Founding Director of the Philip Merrill Center for Strategic Studies and the Robert E. Osgood Professor of Strategic Studies at the Paul H. Nitze School of Advanced International Studies (SAIS) of Johns Hopkins University
· Counselor of State Department & special adviser to Secretary Rice and to the bureaus particularly with regard to matters of war and peace (4/30/07-1/09)
· Named to the Robert E. Osgood chair at SAIS in 2004, and has twice won the school’s Excellence in Teaching Award
· Adjunct professor at the United States Army War College, where he advised the Advanced Strategic Art Program, and was a longstanding member of the Defense Policy Advisory Board and of the National Security Advisory Panel for the National Intelligence Council
· In 1991-93, he directed and edited the official study of air power in the 1991 war with Iraq. For his leadership of The Gulf War Air Power Survey, which included eleven book-length reports, he received the Air Force’s decoration for exceptional civilian service
· In February 1990, he joined the Policy Planning Staff of the Office of the Secretary of Defense, and in July of that year he was appointed to a professorship at SAIS
· In 1985, he became a member of the Strategy Department of the United States Naval War College
· Assistant Professor of Government at Harvard, and Assistant Dean of Harvard College (1982-85)

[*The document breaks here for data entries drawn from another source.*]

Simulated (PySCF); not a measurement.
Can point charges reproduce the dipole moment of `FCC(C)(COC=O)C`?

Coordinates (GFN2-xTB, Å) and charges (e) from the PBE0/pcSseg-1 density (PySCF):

In 1982 he was commissioned in the United States Army Reserve. His service included several years as Military Assistant to the Director of Net Assessment, Office of the Secretary of Defense.
Graduate of Harvard College in 1977 in government (political science) & Ph.D. there in same subject in 1982.
Author of Supreme Command: Soldiers, Statesmen, and Leadership in Wartime (2002), Commandos and Politicians (1978) & Citizens and Soldiers (1985). Co-Author of Military Misfortunes: The Anatomy of Failure in War (1990), Revolution in Warfare? Air Power in the Persian Gulf (1995), and Knives, Tanks, and Missiles: Israel’s Security Revolution (1998), and co-editor of Strategy in the Contemporary World (2002) and War over Kosovo (2001).